Matt's Gallery, 42'44 Copperfield Road, London E3 4RR

  • 2012 10 10 04
    Title : 2012 10 10 04
  • 2012 10 10 05
    Title : 2012 10 10 05
  • 2012 10 10 07
    Title : 2012 10 10 07
  • 2012 10 10 16
    Title : 2012 10 10 16
  • DSC0927
    Title : DSC0927


Revolver, Part II, Matt’s Gallery
Review by Eliza Apperly
In the second installation of Matt’s Gallery’s ‘Revolver’, the focused artistic encounter again co-exists with evolving, perhaps revolving, visual and conceptual associations. In a display which separates, without severing, its three artists and artworks, the viewer experiences both discreet and developing dialogues and, like bullets, the singular and powerful impact of each unique work. For Tai Shani, one of the three exhibiting artists, the singular space given to each artist and artwork is indicative of Matt’s display ethos - a concentrated version of a curatorial stance which ‘always puts the work first’. For Anna Barham, each work is similarly absorbing and isolated, yet also inter-related: ‘I’ve got an image of Russian roulette in my mind - you could spin the show(s) across all 3 parts and see and connect the individual works in any order and create connections between them’.
As Barham points out, the gallery layout complements this play between independent and associated work, with its empty buffer zones between each room. ‘Revolver’s import arguably occurs as much in these interconnecting vestibules as it does in front of the work of Shani, Barham and Graham Gussin. Here, between viewings, significance settles, and then shifts with each new encounter.

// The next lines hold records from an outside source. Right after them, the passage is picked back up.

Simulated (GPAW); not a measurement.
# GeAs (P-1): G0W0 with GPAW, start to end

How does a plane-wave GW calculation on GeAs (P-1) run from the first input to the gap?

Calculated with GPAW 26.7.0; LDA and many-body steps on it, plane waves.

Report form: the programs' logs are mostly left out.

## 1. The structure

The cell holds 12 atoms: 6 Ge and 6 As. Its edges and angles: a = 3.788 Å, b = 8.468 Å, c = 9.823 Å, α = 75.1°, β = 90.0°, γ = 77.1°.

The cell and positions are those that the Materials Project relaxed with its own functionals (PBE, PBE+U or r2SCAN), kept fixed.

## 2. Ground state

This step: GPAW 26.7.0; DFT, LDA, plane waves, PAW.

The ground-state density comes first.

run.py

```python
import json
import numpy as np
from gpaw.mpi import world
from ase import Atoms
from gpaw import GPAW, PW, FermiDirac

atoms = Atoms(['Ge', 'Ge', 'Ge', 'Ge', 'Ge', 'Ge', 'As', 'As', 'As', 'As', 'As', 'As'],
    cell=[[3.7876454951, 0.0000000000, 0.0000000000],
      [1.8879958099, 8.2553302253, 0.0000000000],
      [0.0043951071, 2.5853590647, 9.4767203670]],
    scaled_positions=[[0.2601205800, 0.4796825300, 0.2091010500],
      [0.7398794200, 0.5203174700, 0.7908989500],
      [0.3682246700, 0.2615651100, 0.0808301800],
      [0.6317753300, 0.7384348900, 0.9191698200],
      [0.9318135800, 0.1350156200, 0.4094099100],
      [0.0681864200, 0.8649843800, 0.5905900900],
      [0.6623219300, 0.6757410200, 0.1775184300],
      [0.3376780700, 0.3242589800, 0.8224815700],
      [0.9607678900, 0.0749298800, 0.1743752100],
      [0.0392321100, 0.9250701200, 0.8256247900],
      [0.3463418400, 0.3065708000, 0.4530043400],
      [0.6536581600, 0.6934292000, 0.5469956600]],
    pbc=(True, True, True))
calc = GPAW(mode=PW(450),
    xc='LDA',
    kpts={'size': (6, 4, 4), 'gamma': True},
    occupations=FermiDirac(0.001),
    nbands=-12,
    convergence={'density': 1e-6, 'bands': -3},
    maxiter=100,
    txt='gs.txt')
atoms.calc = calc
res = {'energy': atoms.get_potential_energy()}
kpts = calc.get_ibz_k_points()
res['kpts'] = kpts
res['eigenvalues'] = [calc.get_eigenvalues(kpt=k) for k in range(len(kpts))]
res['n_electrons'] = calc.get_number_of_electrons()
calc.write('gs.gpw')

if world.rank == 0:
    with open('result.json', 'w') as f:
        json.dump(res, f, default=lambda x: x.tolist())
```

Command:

Shani’s ‘Headless/Senseless’ (2011) presents 13 lenticular prints accompanied by a dense, dreamy audio script recounting the lives and fictions of two actresses, Annie Paradise and Jean Heller. Like all of Shani’s multi-layered performances, the piece condenses reality layers into one labyrinthine vocal trail. Piling fiction upon fiction, Shani’s script presents the actress Annie Paradise (‘it’s only a stage name’) recalling her performance as another actress, Jean Heller, who was decapitated. Over-identification, intersection, recollection, dream and desire collide. As, too, do temporal domains, and the ultimate temporal boundary between living and death: ‘On page 78, I’m alive, but on page 79, I’m not’‘
The co-existence of tenses in one material script finds visual reiteration in the box-framed lenticular prints which pick up on strands of the scripted soundtrack. This 1920s technology allows a succession of still images to be layered into a vision of motion or two separate pictures to morph into one another. For Shani it was the ‘perfect media’ to condense her preoccupation with the encapsulation of time. As we walk around the thickly-framed, flat surfaces, photography and film intersect. As we move, people and objects move. From different viewing angles, a head turns, an outfit changes, a wig is put on and then removed. Cabs crawl up a New York avenue and pages of a script fall one by one to the floor. Only occasionally does the gallery lighting, reflecting off the thick box frames, detract from these intricate encasements of motion through time.
In Graham Gussin’s ‘Lens’ (2012) temporal and narrative layers similarly superpose in a series of 22 photographs of a deserted hotel on the Atlantic coast in Portugal. The hotel is situated close to the furthest western point of Europe and was used as the main location in Wim Wenders’ 1982 film-within-a-film ‘The State of Things’, which tells the story of a film crew who become stranded in Portugal while shooting a science-fiction movie. Gussin’s photographs replicate both the sepia tone of the first ten minutes of Wenders’ film, and the post-apocalyptic setting of its meta-film, ‘The Survivors.’ The hotel is seemingly abandoned: empty sun loungers, vacant pool, a deserted lobby and bar. So unpopulated, the building’s smooth architectural curves, white-washed walls and columns sweep out above the wash of the ocean and the light upon water like some cultural artefact, at once mythologized, melancholy and ominous against the glare of the sun and rhythm of the waves.
The architectural ruin is integral to Anna Barham’s ‘Arena’, a richly evocative piece in Barham’s long and ongoing project of writing and generating work with anagrams. The work presents a modular amphitheatre structure in MDF and wood, in and across which plays a recording of the artist reading her book ‘Return to Leptis Magna’ (2010), composed entirely of anagrams of its title. ‘Pen Torrential Gamuts / Pun Torrential Games / Strum Potential Range / Outstrip Mental Range’. On and on the verbal matter winds like a 3D acoustics, moulding, building and re-building construct and connotations from the same letter units. The amphitheatre structure becomes at once a sculpture, a plinth, seating and a stage, projecting the viewer / listener as a performer who constructs her or his own meaning or meanings from the dense, figurative lexical play. At the same time, the classical architectural form counters the democratisation of language and the artwork with its allusions to the infinite efforts throughout history to orchestrate power through edifice or language or both. Barham’s work insists upon language’s capacity for organic and every day evolution, but simultaneously reminds us of the countless authorities contained within words and walls.
With three deeply eloquent works Matt’s Gallery has unquestionably maintained ‘Revolver’s exciting momentum. Rich with thought, reverberating with common concerns, Part II is a brilliant, brooding and buzzing show, a must-see in itself and an enticing precursor to ‘Revolver’s third and final installation.